Don’t like the way the stock market is trending? Want to hold some cash? Welcome to the club! I’ve been bearish on the markets over the last year and have written extensively about my views. But what hasn’t been touched on as much are the tactics of how to execute a bearish strategy and earn as much money as possible for doing so. Anyone who allocates to cash as an asset class can benefit from using good technique. To these points, the distinction between strategy and tactics is a common concept to have awareness of. In the financial media, 90-95% of the discussion is around stock picking, where stocks are headed next, and overall asset allocation. These are all strategic in nature, leaving many investors with tactical blind spots such as paying too much in commissions, interest, fees, and hidden markups.

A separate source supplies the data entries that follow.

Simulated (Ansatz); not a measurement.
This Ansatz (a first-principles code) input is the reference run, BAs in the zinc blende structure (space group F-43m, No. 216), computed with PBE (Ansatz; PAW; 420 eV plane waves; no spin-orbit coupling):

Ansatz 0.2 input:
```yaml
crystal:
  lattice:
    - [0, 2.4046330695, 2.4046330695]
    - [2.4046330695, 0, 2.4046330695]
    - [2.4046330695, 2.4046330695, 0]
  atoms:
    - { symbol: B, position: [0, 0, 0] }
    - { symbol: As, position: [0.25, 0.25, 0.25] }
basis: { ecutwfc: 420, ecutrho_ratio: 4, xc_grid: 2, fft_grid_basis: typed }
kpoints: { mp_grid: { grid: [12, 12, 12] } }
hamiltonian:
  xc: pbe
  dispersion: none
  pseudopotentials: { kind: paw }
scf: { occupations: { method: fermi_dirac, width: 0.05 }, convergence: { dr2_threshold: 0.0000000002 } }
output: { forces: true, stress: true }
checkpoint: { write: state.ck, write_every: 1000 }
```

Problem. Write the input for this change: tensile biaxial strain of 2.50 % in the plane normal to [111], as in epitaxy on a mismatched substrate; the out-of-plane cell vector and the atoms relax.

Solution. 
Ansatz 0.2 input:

For example, let’s say you’ve got a $100,000 account at ETrade and you sold stocks into the summer rally and have been in cash ever since. However, ETrade only pays 0.15% on cash, whereas T-bills and money market funds will soon be paying 5% or more. In the thinking of Chinese philosopher Sun Tsu, such traders are taking the slowest route to victory. Countless customers are in situations just like this, with a $100,000 account leaving $5,000 or more per year in 2023 income on the table. A million-dollar account would potentially leave $50,000 in interest income on the table here under the same circumstances. And this is more common than you’d think.
Bad: Brokerage Sweep Accounts
The default option at most brokerages for your cash is a brokerage sweep account. Most brokerages no longer feel compelled to pay interest to consumers after the 2008 crisis and the resulting zero-interest rate policy over the next 7 years. ETrade pays 0.15%, TD Ameritrade appears to pay 0.3%, and traditional brokerages like Bank of America (BAC) and Fidelity have lousy sweep products as well as decent (but not excellent) money market funds. If you don’t know about money market funds, then the brokerage probably isn’t going to tell you because it’s a huge source of profit for them! If you must use a sweep, Interactive Brokers (IBKR) is a better choice, currently paying about 3.8% annually. Surprisingly, Robinhood (HOOD) actually may also be among the better brokerages in this respect, paying 4% interest for members who subscribe to their “gold” program (or maybe not, as they seem to not be accepting any new accounts for their cash management program).
My unscientific sample of brokerages indicates that most customers who use default sweep accounts would make about 1%, or $1,000 annually off of 100k in cash, although there’s a wide variation in brokers. That’s a terrible deal. Switching brokerages is another tactic that investors should be aware of. This goes beyond commissions and into interest, margin, or any other services that you use as an investor, but your choice of broker has a huge impact on your long-term financial success.
Better: Vanguard Federal Money Market Fund
In almost every case, brokerages are making a spread between what they’re able to earn in interest and what they’re passing along to you as a customer in sweep accounts. So here we use another classic business tactic– cutting out the middleman! Instead of using a default sweep account, park money in a money market fund and pay 11 basis points annually points in fees rather than a spread of 50-500 bps!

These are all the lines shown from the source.